The Directors Guild of America announced its nominees for director of the year today. And if the DGA's slate is any indication, the Oscar race for Best Director Oscar, often one of the show's sleepier categories, could be the most combustible in years.
With her DGA nod, The Hurt Locker director Kathryn Bigelow looks more and more like the frontrunner heading into the big show. She's already racked up Best Director honors from the Los Angeles and New York Film critics' groups. Those led to the National Society of film Critics crowning her 2009's best, no surprise since the movie world doesn't really acknowledge the existence of an America beyond the Thirty Mile Zone and Manhattan. Bigelow would be the first woman in the 82-year history of the Academy Awards to win Best Director. And we all know how Hollywood loves patting itself on its Armani -padded back for breaking barriers decades after they should have been destroyed (see: Halle Berry, Denzel Washington).

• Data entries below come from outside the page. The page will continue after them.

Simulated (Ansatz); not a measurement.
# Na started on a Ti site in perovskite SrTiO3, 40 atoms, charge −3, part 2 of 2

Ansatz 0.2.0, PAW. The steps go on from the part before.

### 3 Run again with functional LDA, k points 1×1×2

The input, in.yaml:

Anyway, Bigelow seems like a delight. The only trouble she might cause at the Kodak Theater would revolve around ex-husband, fellow DGA (and likely Oscar) nominee and King of the World James Cameron (Avatar). Cameron is not exactly known as a sweetheart around the smoggy Burbank backlots. He's even mean to autograph-seeking fanboys! But the man comes along every dozen or so years to drop a box office beast that keeps the rest of Hollywood afloat, so expect his distinctive brand of Canadian megalomania to battle Jack Nicholson's black shades for the ceremony spotlight.
Next we have fidgety chatterbox Quentin Tarantino (Inglourious Basterds). When not rambling away as an erstwhile American Idol judge (QT's critiques actually made Paula Abdul's seem cogent) Tarantino likes to show up drunk on Leno for a giant chin-off and proclaim to the world that Brad Pitt, despite denying it, is still a big stoner.
Then we've got Up In The Air's mouthbreathing hoverer Jason Reitman (who made the big mistake of talking smack to a Friend of Tom Ford in front of a Times journalist) and possible borderline abuse-abettor Lee Daniels (Precious) rounding out the field.
Regardless of the winner and whatever catfights ensue on the interminable march to the Oscar podium, this looks to be the most interesting year for Best Director since Roman Polanski came out of left field (and through a satellite feed) to win for The Pianist in 2002.
Speaking of Polanski, the man currently under the most enviable house arrest ever might actually be in La La Land during the ceremony this year!